The Australian Bureau of Statistics labour force figures for May, released this morning, show SA’s jobless rate easing from 7.3 to 6.9 per cent, seasonally adjusted.
But that’s still 0.8 per cent worse than the nearest competitors (Queensland and Tasmania), and well above the national average of 5.5 per cent.
In trend terms, SA was the only state to record a rise in the unemployment rate, from 7.0 per cent to 7.1.
Unsurprisingly, the State Government was promoting the seasonally adjusted figure, while the Opposition hammered the trend rate, “where for 30 months we’ve had the worst unemployment rate in the nation”.
However, Weatherill noted the 0.4 per cent improvement in the headline figure was “the largest improvement in the nation, but it’s still too high”.
“What it shows is that we’ve got a massive task ahead of us to continue to grow the kind of fast-growing, exciting industries we need to outstrip the ones that are closing,” he said, noting that next week’s state budget would attempt to meet the challenge.
“It’s a very challenging time and our budget will all be about jobs – the creation of jobs, the supporting of the new industries and showing people the pathway of how they can get jobs in those industries,” he said.
But Liberal spokesman Corey Wingard noted that neither the rhetoric nor the nation-leading unemployment status had changed.
“These jobs budgets the Premier keeps putting out just aren’t working for SA,” he said.
“I’m tiring of it, and I think all South Australians are tiring of it… the Premier and Treasurer have shown they don’t know what they’re doing.
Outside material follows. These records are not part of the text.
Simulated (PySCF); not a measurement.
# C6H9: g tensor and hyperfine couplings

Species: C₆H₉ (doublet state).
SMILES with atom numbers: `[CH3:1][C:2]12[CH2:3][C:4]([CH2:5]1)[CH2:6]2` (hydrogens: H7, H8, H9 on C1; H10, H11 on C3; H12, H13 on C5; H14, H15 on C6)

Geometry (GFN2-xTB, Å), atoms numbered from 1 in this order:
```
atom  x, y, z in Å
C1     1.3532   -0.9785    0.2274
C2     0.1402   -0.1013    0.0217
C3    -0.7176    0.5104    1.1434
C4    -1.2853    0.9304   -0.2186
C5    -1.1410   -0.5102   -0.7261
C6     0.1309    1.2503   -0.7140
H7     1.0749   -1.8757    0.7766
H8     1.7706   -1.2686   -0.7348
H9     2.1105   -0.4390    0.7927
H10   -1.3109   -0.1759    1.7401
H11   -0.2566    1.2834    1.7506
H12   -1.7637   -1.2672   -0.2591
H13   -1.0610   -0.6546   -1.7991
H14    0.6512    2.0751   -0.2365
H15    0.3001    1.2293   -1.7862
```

“It’s very sad for SA to be in this situation… the big factor is we’re so far off the national average. That’s the key point here – why is SA so far off every other state?”
The SA Property Council called on the Government to adopt specific job creation strategies in the budget, which Treasurer Tom Koutsantonis will hand down next Thursday.
Executive director Daniel Gannon argued for land tax reform, the abolition of stamp duty, council amalgamations, population growth strategies and a taskforce to help lure top ASX100 companies to headquarter in Adelaide.
“With less than 130 days until Holden closes, we need urgent reforms to prevent the jobless queue from extending further,” he said.
“We need to create an environment that attracts more people and more investment, and that means getting the basics right.”
The unemployment figures, and the Premier’s pledge to foster new industries, coincided with today’s confirmation that the Royal Croquet Club – a symbol of both Adelaide’s emerging pop-up bar culture and Riverbank rejuvenation – was in voluntary administration.